It is my understanding that the priest’s intention to consecrate is necessary for transubstantiation to take place. I know that there are Catholic priests out there that do not believe in the Real Presence. If the celebrating priest does not believe he CAN confect the Eucharist, is it possible that he therefore doesn’t INTEND to consecrate, even if he says the correct formula? How can he intend what, to him, is impossible?
If a priest intends to consecrate the loaf of bread back in the rectory during the mass, does it happen? I’m wondering if a priest who lost his faith or had malice in his heart towards God for some reason, could he consecrate a whole pita bread factory (assuming that is valid matter) out of malice for the Eucharist?
“I know that there are Catholic priests out there that do not believe in the Real Presence…”
Responding to this sort of speculation is difficult. This line of inquiry is usually unhelpful. Speculative curiosity about hypothetic situations can lead to meditation and contemplative prayer, but it can also lead to a idleness and gossip that is antithetical to the Christian life.
Yes, there may be priests who do not believe in the Real Presence. Yes, of the 400,000 + ordained men currently alive, there are probably some who are horrific sinners of dissipate faith, dissolute life, and dispassionate evil. We should pray for them.
Imagine the horrors of hell. Then multiply that a hundred fold for a priest who goes to hell.
Imagine, particularly, the pain experienced by a priest who loses faith in the Blessed Sacrament and then dies.
After death, he no longer has need of faith. He has knowledge. He knows, in a manner more full and more acute than the holiest of mystics alive today knows, the reality and profundity of the Eucharist which he once held in his hands. Now he is for all eternity shut off from the blissful sight of that marvelous gift.

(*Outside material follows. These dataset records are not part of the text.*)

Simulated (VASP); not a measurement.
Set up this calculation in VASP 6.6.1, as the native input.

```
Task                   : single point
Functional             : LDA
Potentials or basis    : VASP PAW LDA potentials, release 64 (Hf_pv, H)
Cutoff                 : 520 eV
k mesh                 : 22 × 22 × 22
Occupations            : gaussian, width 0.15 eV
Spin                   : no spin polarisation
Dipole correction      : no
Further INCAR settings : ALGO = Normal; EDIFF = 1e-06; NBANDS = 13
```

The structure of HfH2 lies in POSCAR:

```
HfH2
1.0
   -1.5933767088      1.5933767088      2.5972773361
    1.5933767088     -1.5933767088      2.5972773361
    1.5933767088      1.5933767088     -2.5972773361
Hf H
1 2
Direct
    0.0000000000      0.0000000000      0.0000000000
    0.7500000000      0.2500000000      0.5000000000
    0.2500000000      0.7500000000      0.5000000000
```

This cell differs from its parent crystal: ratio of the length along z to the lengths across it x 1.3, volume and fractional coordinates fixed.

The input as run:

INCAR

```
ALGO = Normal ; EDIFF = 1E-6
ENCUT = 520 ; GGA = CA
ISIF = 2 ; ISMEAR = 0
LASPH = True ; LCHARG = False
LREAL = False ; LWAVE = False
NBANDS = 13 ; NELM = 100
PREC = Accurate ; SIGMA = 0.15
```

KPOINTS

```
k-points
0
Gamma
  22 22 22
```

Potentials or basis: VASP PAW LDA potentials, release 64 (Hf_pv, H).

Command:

How he must scream in agony.
We should pray for all priests, but especially for priests who have doubts or who have lost their faith and lost their way.
There are multiple stories of perfidious priests and the Eucharist. There is the sad tale of Father Charles Chiniquy, who clashed with the bishop of Chicago in the 1850’s and ended up being suspended and excommunicated for his intransigence. (It’s not good to die excommunicated.) He became a fanatical Protestant who wrote books against the Catholic Church and created horrible lies about the Church’s supposed involvement in the assassination of Lincoln. He, according to some rumors, upon receiving notice of his excommunication, walked out in the street in Chicago and saw a passing bread truck and pronounced the words of consecration over it. The story, as it is told, is full of holes. Other versions of this faux legend surface every few years but there is no proof that it happened.
Were it to happen, woe betide the priest who did it. Suffice it to say that were something like this to happen, the priest would be in a world of eternal hurt in the afterlife.
Happier are the stories of priests who doubted the reality of the Eucharist but became convinced because of an interior or exterior Eucharistic miracle. Consider the miracle of Lanciano, where are kept to this day a monstrance holding the remnants of a Host which was shown to be real flesh and a chalice containing globules of coagulated blood, some thirteen centuries after the miracle took place.
The Holy Spirit is with the Church until the end of time, guiding Her and guarding Her from error. Despite the sinfulness of priests and their perfidious actions (along with the perfidy of laity as well!), Holy Church will continue to provide the real sacraments to the world. That is all we really need to know.